While in college, I worked during the summer as a lifeguard at a large city pool. I also taught swimming and trained future lifeguards. When not teaching or training, we lifeguards would sit for hours in a lifeguard tower watching over hundreds of kids splashing, swimming, and screaming in the pool. The noise of those many young voices was frequently interrupted by the shrill of our whistles telling kids to stop running or playing too rough.
Occasionally, I would notice a kid disappear underwater and stay under longer than normal. I would have to dive in the pool to retrieve a boy or girl who if left without the hope of rescue would have drowned. The noisy, turbulent, and potentially dangerous swimming pool environment reminds me of our world. This is a socially noisy, relationally turbulent, and spiritually dangerous time. The potential for danger surrounds us like a crammed city swimming pool filled with kids at the height of summer use. People are going under without notice in the noisy waters of our current uncertainty.
Every kid I rescued thought for sure they were OK until they weren’t. The other kids only thought the screaming and thrashing of a potential victim was someone just having fun. I was trained to look past those faulty interpretations to discern the indicators of a facial expression in panic or the unnatural movements of a non-swimmer.
Today, we all need to take inventory of those whom God has placed in our lives. Look at them and ask the Lord for discernment to see if they are being overwhelmed by the unusual emotional pressure present at this moment in history.
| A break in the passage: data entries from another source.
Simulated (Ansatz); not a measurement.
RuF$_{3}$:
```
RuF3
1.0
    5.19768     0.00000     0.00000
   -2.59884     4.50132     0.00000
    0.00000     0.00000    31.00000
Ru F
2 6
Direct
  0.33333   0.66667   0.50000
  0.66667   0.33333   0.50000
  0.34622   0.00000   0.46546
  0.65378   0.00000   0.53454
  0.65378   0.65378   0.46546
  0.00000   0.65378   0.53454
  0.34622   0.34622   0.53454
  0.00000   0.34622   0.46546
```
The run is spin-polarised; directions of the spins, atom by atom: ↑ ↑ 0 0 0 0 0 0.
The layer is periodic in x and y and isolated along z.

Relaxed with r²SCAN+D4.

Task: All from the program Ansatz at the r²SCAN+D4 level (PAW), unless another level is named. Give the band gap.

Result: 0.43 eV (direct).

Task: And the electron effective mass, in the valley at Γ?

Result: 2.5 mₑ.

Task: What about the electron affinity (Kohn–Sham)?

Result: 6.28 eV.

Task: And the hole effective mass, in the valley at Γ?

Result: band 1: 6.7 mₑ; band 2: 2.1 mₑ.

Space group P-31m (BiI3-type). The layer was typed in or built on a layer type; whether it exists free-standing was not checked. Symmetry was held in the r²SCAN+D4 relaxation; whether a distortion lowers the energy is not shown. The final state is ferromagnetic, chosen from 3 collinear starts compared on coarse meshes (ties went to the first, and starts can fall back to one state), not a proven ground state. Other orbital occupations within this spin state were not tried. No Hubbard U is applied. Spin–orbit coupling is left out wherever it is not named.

People are drowning all around us. Our culture is drowning. People are silently disappearing off social media and from places of normal fellowship. They are slipping off our radar and into places of great emotional and spiritual jeopardy. We can’t wait for someone else to do something. If you see something, don’t just say something. Do something. All of us are called to be relational lifeguards demonstrating our love in tangible ways rescuing people who have found themselves in places of great jeopardy and need our help to survive.